The German visual artists who worked during the Weimar Republic — among them George Grosz, Hannah Höch, and Otto Dix — are celebrated the world over for their stylistic inventions and brutal critiques of bourgeois life. Less well known today, though, are their book designer contemporaries, who helped turn 1920s Berlin into an epicenter of experimental publishing. Weimar book artists mashed up the styles of new art movements — Expressionism, New Objectivity, Constructivism, plus photography — to design unique and politically provocative covers and jackets.
The Book Cover in the Weimar Republic, published by Taschen, is the first compendium of book covers from Germany’s doomed era of creative progress. It presents 1,000 designs from 1919–33, all culled from the collection of bookseller and collector Jürgen Holstein. Selections range from a magazine cover featuring the robot protagonist of sci-fi film Metropolis to caricatures of Hitler, to Georg Salter’s famous jacket design for the best-selling novel Berlin Alexanderplatz.
These Weimar covers are a reminder of the aesthetic wonders of analog design techniques, especially in the age of ebooks. “No computers existed to help out designers back then, but it’s also true that no computer has yet been able to match the signature styles of such artists, not to mention their unique handwriting,” writes historian Christoph Stolzl in the book. “It was all done by hand: letters were drawn by hand before they were cast in lead, collages were assembled with scissors and glue, lithograph illustrations were laboriously inserted amid the already lengthy printing process, and embossing plates were carefully led down. What these designers created, with what we now consider fairly primitive techniques, is simply breathtaking.”

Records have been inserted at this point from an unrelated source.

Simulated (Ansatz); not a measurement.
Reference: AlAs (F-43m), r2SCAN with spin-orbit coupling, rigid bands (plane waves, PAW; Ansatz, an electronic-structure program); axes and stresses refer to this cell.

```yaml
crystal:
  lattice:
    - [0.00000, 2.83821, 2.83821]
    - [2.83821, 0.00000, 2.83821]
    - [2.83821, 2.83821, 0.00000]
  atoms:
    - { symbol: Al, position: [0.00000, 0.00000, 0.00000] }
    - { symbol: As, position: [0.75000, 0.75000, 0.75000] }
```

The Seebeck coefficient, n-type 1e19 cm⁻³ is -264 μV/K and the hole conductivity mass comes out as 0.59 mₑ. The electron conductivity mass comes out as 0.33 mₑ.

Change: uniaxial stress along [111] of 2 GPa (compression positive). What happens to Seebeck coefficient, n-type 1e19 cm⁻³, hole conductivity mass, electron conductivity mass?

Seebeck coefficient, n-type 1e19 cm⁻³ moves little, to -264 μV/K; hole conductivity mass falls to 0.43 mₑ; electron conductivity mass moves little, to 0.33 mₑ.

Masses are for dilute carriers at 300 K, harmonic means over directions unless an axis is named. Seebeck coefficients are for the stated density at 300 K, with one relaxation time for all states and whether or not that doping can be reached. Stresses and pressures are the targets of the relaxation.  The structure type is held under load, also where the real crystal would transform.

Many of the rare books in this trove were declared “degenerate” and “unGerman” and publicly burned by the Nazis in May 1933, after which many artists and bibliophiles fled the country. This context makes The Book Cover in the Weimar Republic more than just another “special collection” of graphic design eye candy. As a whole, the collection is a “monument to the breadth and variety of intellect that ‘Weimar culture’ fostered,” Stolzl writes, a monument to the hectic hub of creativity and intellectualism that was Berlin between the world wars. Stolzl continues:
[The collection] is a monument to the sense of what was possible in the better Germany that existed between 1918 and 1933. [It] proves that democratic Germany had every chance to become a model incubator for an ideal global culture. It had so many spirited, courageous publishers, so many original perspectives, and was so open to dealing with any and all issues! From the debates surrounding socialism to women’s liberation and youth issues, from politically engaged travel journalism to the “Jewish question,” from architecture to urban planning to film—[these books reflect] the freewheeling, curious mindset of the time … There was no going back after January 30, 1933, when most of this culture was trampled and burned, its creators persecuted or driven out of the country.
With this background, looking over the book’s designs today calls to mind current threats to free speech and artistic expression, whether Trump’s fascist rhetoric or the heritage-destroying ISIS. The collection serves as a reminder not to take something as seemingly simple as a book jacket for granted. “Looking at this monument,” Stolzl writes, “who can help feeling quiet and wistful, saddened by such an auspicious beginning that was denied the chance to progress?”